All Products
Search
Document Center

Tablestore:Use Function Compute to cleanse data

Last Updated:Nov 11, 2024

Tablestore provides highly concurrent write performance and low storage cost and is suitable for storing IoT data, logs, and monitoring data. When you write data to a Tablestore data table, you can cleanse the data by using Function Compute and write the cleansed data to another data table in Tablestore. You can access raw data or cleansed data in Tablestore in real time.

Sample scenarios

You want to write log data that includes three fields to data table in Tablestore. To efficiently query the logs, you must write the logs in which the value of the level field is greater than 1 to another data table named result in Tablestore. The following table describes the fields that are included in the logs.

Field

Type

Description

id

Integer

The ID of the log.

level

Integer

The level of the log. A larger value indicates a higher level.

message

String

The content of the log.

Step 1: Enable the Stream feature for the data table

Before you create a trigger, you must enable the Stream feature for the data table in the Tablestore console to allow the function to process incremental data that is written to the table.

  1. Log on to the Tablestore console.

  2. In the top navigation bar, select a region.

  3. On the Overview page, click the name of the instance that you want to manage or click Manage Instance in the Actions column.

  4. On the Tables tab of the Instance Details tab, click the name of the data table that you want to manage and then click the Tunnels tab. Alternatively, you can click the fig_001 icon and then click Tunnels.

  5. On the Tunnels tab, click Enable in the Stream Information section.

  6. In the Enable Stream dialog box, configure the Log Expiration Time parameter and click Enable.

    The value of the Log Expiration Time parameter must be a non-zero integer. Unit: hours. Maximum value: 168.

    Important

    The Log Expiration Time parameter cannot be modified after it is specified. Proceed with caution.

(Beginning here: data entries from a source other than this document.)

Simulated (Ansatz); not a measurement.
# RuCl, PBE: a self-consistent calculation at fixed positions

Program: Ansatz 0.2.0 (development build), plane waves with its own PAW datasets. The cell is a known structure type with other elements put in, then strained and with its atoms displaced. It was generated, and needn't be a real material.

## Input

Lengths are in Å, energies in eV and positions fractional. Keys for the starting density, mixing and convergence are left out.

Step 2: Create a function and Tablestore trigger

  1. Create a function.

    1. Log on to the Function Compute console.

    2. Optional: In the upper-right corner of the page, click Go to Function Compute 3.0.

      Note
      • Function Compute 3.0 provides various enhanced features. In this example, Function Compute 3.0 is used.

      • If Back to Function Compute 2.0 is displayed in the upper-right corner of the page, skip this step because you are already in the Function Compute 3.0 console.

    3. In the left-side navigation pane, click Functions.

    4. In the top navigation bar, select a region. On the Functions page, click Create Function.

    5. On the Create Function page, select a method to create a function, configure the following parameters, and then click Create.

      In this example, Event Function is selected to illustrate how to create a function to compute data modifications in Tablestore in real time.

      Note

      You can select Event Function, Web Function, or Task Function as the method that is used to create a function to process data in Tablestore. For more information, see Selection of methods to create functions.

      • If you want data processing to be automatically triggered by data modifications in Tablestore, select Event Function. For more information, see Create an event function.

      • If you want data processing to be automatically triggered by specific HTTP requests, select Web Function. For more information, see Create a web function.

      • If you want data processing to be periodically or asynchronously triggered, select Task Function. For more information, see Create a task function.

      • Basic Settings: Configure the Function Name parameter.

      • Code: Configure the runtime and code-related information of the function.

        Parameter

        Description

        Example

        Runtime

        Select a runtime, such as Python, Java, PHP, or Node.js, or Custom Container Image.

        Custom Container Image

        In this example, Python 3.9 is selected.

        Code Upload Method

        Specify how you want code to be uploaded to Function Compute.

        • Use Sample Code: You can select the sample code provided by Function Compute to create a function based on your business requirements. This is the default method.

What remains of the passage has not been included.